Macro - Output Gaps Flashcards
Actual growth rates
Measured by changes in real GDP over time. The growth rate is often very volatile as shown on diagrams.
Long term growth rates
Average sustainable rate of growth over a period of time, also known as the trend rate of growth. The trend of the long run growth tare is determined by changes in the productive capacity of the economy.
What’s the distinction between actual growth rates and long-term trends in growth rates?
Actual growth rates refer to the observed rate of growth in a specific period of time, usually measured in years, for a particular variable such as GDP, population, or productivity.
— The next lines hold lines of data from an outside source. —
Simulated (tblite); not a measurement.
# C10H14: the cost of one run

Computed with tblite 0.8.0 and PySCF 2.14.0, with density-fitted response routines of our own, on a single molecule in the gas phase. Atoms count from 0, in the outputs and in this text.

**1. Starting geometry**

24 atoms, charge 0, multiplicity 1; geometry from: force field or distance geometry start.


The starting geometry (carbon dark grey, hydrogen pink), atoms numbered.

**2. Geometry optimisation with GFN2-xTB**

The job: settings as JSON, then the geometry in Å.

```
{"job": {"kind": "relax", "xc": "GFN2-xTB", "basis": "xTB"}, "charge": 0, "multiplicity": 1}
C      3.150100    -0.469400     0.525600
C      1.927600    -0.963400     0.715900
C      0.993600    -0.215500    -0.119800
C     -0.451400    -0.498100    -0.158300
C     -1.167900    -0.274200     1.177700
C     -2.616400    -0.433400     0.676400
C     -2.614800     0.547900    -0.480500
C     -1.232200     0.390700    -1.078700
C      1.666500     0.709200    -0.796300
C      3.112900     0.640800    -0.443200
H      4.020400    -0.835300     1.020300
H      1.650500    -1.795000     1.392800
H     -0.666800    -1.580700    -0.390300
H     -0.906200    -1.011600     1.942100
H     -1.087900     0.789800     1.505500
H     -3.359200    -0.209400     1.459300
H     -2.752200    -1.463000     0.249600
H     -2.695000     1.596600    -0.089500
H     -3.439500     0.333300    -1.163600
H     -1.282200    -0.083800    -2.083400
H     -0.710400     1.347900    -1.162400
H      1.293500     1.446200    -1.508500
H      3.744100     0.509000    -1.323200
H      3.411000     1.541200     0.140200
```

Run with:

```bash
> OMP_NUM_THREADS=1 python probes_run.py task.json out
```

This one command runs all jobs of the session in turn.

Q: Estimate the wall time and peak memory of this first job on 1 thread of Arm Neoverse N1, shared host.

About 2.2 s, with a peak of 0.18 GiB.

On the other hand, long-term trends in growth rates refer to the underlying pattern or direction of growth over an extended period, often several decades or more
Positive output gap
if the actual level of real GDP is greater than the maximum potential level of real GDP then there is a positive output gap. Positive output gaps are unsustainable in the long run according to the classical economic model of AS/AD due to the fact that workers will revise up their wages in the long run causing SRAS to decrease and the economy to move back to full employment.
Negative output gaps
The output gap is the difference between the actual level of real GDP and the maximum potential level of real GDP. If the actual level of real GDP is less than the maximum potential level of real GDP there is a negative output gap, meaning there is spare capacity within the economy.
Why are output gaps difficult to measure
It is very difficult to estimate the size of the output gap of an economy, due to the fact that in order to do this you need to estimate the economy’s maximum potential output level. The many different variables that determine the maximum potential output level make this difficult to do e.g. changes in the quantity of labour, the productivity/quality of the workforce, the spare capacity of individual businesses etc.
How do AS/AD diagrams show a output gap
When the actual growth rate is greater than the trend growth rate, there is a positive output gap within the economy. In contrast to this, when the actual growth rate is lower than the trend growth rate, there is a negative output gap within the economy.